When some castaways have to organize themselves, one of them has to be the leader. But will he be able to lead his friends to survival?

Components

Tokens (People, Food, Shelter, Tools, Success, Fail) Cards (Missions, Risks and Survival Missions)

Setup

The players agree about one of them becoming the leader (or decide randomly). The other players take control of the resources, with each player controlling one or two resources, depending on the number of players. Every player receives the same number of the resources he/she controls.

Reveal one Survival Mission card. It has the following information:

Resources Requirements: minimal amounts of each resource necessary to succeed. At least two requirements have to be fulfilled (3 for 5 players).

Group Success Requirement: the amount of Success tokens that the whole party needs to win, by adding the tokens of each player, including the leader (Fail tokens don’t cancel Success tokens of other players).

Individual Success Requirement: if both conditions above are fulfilled, this indicates the amount of Success tokens for each player to win the game.

Then, draw 10 Mission cards, but don’t reveal them.

Development

The game goes for five rounds.

Each round, reveal two Mission cards. The party chooses one and discard the other. Mission cards contain:

Requirements: minimal amounts of each resource necessary to succeed. Resources used in each mission are spent.

Risks: amount and level of the Risk cards that will be used during the mission. Risks are color-coded (yellow, orange and red), meaning crescent possibilities of losing resources.

Rewards: every requirement leads to a cross-resources reward, e.g., a success in the Food requirement will be rewarded with People.

After the mission is chosen, draw Risk cards determined by the mission. Then, the leader acts: first, take a peek at one of the Risk cards (but don’t show to the others). Then, decide the order of revealing Risk cards and suggest for each player the amount of resources to be used.

Each player decides the amount of resources he/she will spend. Then, Risk cards are revealed. For each Risk, players check if resources are lost. In the end, remaining resources are used to fulfill the Requirements and rewards are given. Then, some things can happen:

1) Player followed leader’s suggestion and succeeded: both player and leader receive a Success token each.

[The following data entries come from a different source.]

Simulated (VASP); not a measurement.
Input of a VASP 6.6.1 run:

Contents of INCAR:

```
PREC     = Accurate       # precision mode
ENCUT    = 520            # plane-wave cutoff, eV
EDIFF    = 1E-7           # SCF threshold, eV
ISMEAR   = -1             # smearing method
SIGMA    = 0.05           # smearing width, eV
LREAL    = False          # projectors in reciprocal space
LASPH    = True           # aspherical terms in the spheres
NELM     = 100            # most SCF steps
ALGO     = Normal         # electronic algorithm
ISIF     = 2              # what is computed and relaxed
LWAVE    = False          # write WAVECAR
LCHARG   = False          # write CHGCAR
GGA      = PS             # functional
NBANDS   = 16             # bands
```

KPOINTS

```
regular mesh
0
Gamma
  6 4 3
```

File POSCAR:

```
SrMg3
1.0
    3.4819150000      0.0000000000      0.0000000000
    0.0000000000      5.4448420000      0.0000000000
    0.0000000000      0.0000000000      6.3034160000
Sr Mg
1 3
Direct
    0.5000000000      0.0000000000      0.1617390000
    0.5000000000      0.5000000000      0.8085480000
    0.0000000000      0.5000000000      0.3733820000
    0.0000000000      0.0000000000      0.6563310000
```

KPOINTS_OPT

2) Player followed leader’s suggestion and failed: both player and leader receive a Fail token each.

3) Player didn’t follow leader’s suggestion and succeeded: player receives three Success tokens.

4) Player didn’t follow leader’s suggestion and failed: player receives two Fail tokens.

A Fail token and a Success token cancel each other.

After fifth mission, players check Survival Mission. If any of the two initial conditions isn’t met, the party loses. If both are met, the party wins. Then, each player checks for the third condition and wins or loses. If the majority of players wins, the leader wins too. If not, he loses too.